The déjà vu congressional race for Florida’s southernmost district features the same candidates, the same slogans and the same issues as it did two years ago.
Except this time it also involves a federal grand jury, a pile of ethics violations and an FBI witness on the lam.
Republican U.S. Rep. David Rivera handily defeated Democrat Joe Garcia in 2010. Now the congressman, plagued by controversy, is fighting for his political survival.
His party has largely abandoned him. He has been unable to raise much campaign money. And he has had to defend himself about pending federal investigations and state ethics charges in almost all of his recent public appearances.
Rivera has tried to counter these questions with political judo. The FBI probe? An invention, he claims, of The Miami Herald, El Nuevo Herald and other media outlets. The 11 charges the Florida Commission of Ethics filed this week? A Democratic hit job. As for his opponent, Rivera has deployed the gravest of slurs: Garcia, he insists — without offering any proof — is an agent of Fidel Castro.
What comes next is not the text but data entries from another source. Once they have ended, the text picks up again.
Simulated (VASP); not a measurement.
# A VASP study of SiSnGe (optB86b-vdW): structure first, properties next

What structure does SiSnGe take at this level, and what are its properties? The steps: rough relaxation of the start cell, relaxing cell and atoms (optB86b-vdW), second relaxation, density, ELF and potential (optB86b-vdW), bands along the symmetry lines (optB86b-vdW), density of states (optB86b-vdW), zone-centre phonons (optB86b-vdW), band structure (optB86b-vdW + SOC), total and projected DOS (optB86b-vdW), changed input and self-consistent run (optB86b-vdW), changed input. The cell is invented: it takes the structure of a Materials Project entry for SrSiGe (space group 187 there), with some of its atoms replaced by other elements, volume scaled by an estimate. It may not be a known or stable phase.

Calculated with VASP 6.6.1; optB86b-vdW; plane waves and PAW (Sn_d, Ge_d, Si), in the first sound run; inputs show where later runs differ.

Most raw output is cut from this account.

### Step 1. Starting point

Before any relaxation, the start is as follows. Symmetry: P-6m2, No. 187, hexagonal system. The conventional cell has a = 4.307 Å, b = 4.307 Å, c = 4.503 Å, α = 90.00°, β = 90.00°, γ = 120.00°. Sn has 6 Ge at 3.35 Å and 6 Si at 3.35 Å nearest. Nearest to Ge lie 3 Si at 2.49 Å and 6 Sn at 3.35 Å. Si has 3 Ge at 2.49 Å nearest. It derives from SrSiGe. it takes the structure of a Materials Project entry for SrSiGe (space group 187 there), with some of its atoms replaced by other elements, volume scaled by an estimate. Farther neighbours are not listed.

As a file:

“That’s what’s at stake in this election,” Rivera told a Spanish-language television station this week. “Not these false allegations: having Havana’s man in Congress.”
The day before, Garcia, who has employed a campaign strategy of getting out of Rivera’s way, accused the congressman of engaging in “a great campaign of disinformation.”
“He’s in a desperate place,” Garcia told reporters at a forum sponsored by the AARP. “This is not about investigations ... When this gentleman gets up, he stands up for all of us.”
Rivera, 47, and Garcia, 49, are vying to represent Congressional District 26, whose newly redrawn borders extend from Kendall to Key West. Neither Garcia, who is divorced and has a teenage daughter, nor Rivera, who is unmarried, lives in the district — nor are they required to. Two other candidates, Angel Fernandez and Jose Peixoto, are running without party affiliation, though they have not mounted major campaigns.
The inclusion of the more moderate Florida Keys has made the district slightly less favorable for the incumbent Rivera, whose previous district stretched from western Miami-Dade to east of Naples.
Still, political analysts widely rated the new district as leaning Republican — until after the Democratic primary, in which a little-funded first-time candidate, Justin Lamar Sternad, carried out an extensive direct-mail campaign with sophisticated voter targeting.
Two campaign vendors, who have since given statements and turned over evidence to the FBI, have said Rivera ran Sternad’s operation. The conduit was Rivera’s close friend, Ana Sol Alliegro — Sternad’s campaign manager — who delivered envelopes stuffed with cash to a printing company. Alliegro vanished after skipping a scheduled interview with FBI agents, who are still trying to talk to her.
Word of the federal investigation, which drew the attention of a grand jury, prompted Rivera to slip in the polls. Two Democratic surveys and one Republican one have shown Garcia ahead by around 10 percentage points — a lead that a few months earlier would have been unthinkable. Despite Rivera saying his internal polls show him ahead, political analysts changed their predictions to make them less favorable to the congressman.